LSU reliever Nate Ackenhausen threw 3.2 shutout innings in the Tigers' 10-3 SEC second-round tournament win over South Carolina Wednesday in Hoover, Ala.
LSU reliever Nate Ackenhausen threw 3.2 shutout innings in the Tigers' 10-3 SEC second-round tournament win over South Carolina Wednesday in Hoover, Ala. (Courtesy of LSU Athletics)

Maybe wearing the hand-me-down glove of the SEC's Pitcher of the Year is providing LSU's Thatcher Hurd with a needed boost.

Hurd, again using one of the gloves worn by teammate Paul Skenes, started and blanked South Carolina in the first four innings Wednesday as the No. 5 LSU rolled to a 10-3 SEC tournament second-round victory over South Carolina in Hoover, Ala.

"My glove broke the other day (playing catch with Skenes)," Hurd said. "So I've been using Paul's hand-me-down. And it's got good mojo, so I'm going to keep rolling with it."

The win advanced LSU (43-13) into Thursday’s 4:30 p.m. second-round game against 4th ranked and SEC regular season co-champ Arkansas. The Razorbacks edged Texas A&M 6-5 in 11 innings Wednesday afternoon. South Carolina (39-18) plays the Aggies 9:30 a.m. Thursday.

Hurd, who pitched well in relief in six of his last seven previous appearances, retired the first 12 South Carolina hitters through four innings before giving up a leadoff solo homer in the fifth. He finished allowing three runs on four hits in 5.1 innings.

"We've had a couple really tough games that really stand out in terms of struggles at the back end of the game or giving up leads and those types of things,," said LSU second-year head Jay Johnson said of Hurd's first season this year with the Tigers after transferring from UCLA. "If you look at the totality of it, today is not a surprise.

"He threw five shutout innings at Texas. He's had really good starts along the way. I don't remember who we were playing, it was like Samford or Butler. He looked like a major leaguer that night last Thursday against Georgia, executed at a really high level. I have a lot of confidence in him, and that's why we've continued to pitch him."

Hurd said his fastball command was a key for him against the Gamecocks in executing his plan.
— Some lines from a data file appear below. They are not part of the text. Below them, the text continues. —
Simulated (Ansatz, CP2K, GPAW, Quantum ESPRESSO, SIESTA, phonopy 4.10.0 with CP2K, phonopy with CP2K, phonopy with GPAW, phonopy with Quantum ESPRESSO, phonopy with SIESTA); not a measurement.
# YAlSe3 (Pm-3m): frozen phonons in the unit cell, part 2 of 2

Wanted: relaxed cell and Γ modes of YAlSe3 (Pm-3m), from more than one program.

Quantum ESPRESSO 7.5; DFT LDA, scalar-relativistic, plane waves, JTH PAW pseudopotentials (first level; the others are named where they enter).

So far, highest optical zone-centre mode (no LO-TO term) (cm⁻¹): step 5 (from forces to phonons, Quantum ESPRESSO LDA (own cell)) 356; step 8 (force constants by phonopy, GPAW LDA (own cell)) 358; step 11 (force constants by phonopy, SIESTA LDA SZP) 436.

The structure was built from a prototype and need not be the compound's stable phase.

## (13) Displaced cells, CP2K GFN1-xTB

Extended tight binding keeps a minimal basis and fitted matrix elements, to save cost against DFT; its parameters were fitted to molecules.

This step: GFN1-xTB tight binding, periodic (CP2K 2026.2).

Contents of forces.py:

"Just attack the zone with my stuff, everything with full conviction, get ahead.," Hurd said. "At times I could have done better at getting ahead and not being too fine. But you build off every outing, and so we'll continue to attack the strike zone and keep going."

LSU reliever Nate Ackenhausen was also brilliant. He threw 3.2 shutout innings, allowing one hit while walking three and striking out six.

Every LSU starter but one had at least one of LSU’s 12 hits – 11 singles and a two-run homer by left fielder Brayden Jobert – off five South Carolina pitchers. Four Tigers had two hits and two RBI each as Johnson earned his 400th career win.

"I feel like we were firing on all cylinders today," Jobert said. "That (his homer) just happened to be the start of it. We have amazing players 1 through 9, and if we just play our ball, we feel like nobody can handle us. I've never been on a team that it's been like that."

South Carolina starting pitcher Eli Jones retired LSU’s first five of six batters before Tigers’ shortstop Jordan Thompson worked back from a 1-2 count to earn a two-out second inning walk on a 3-2 pitch.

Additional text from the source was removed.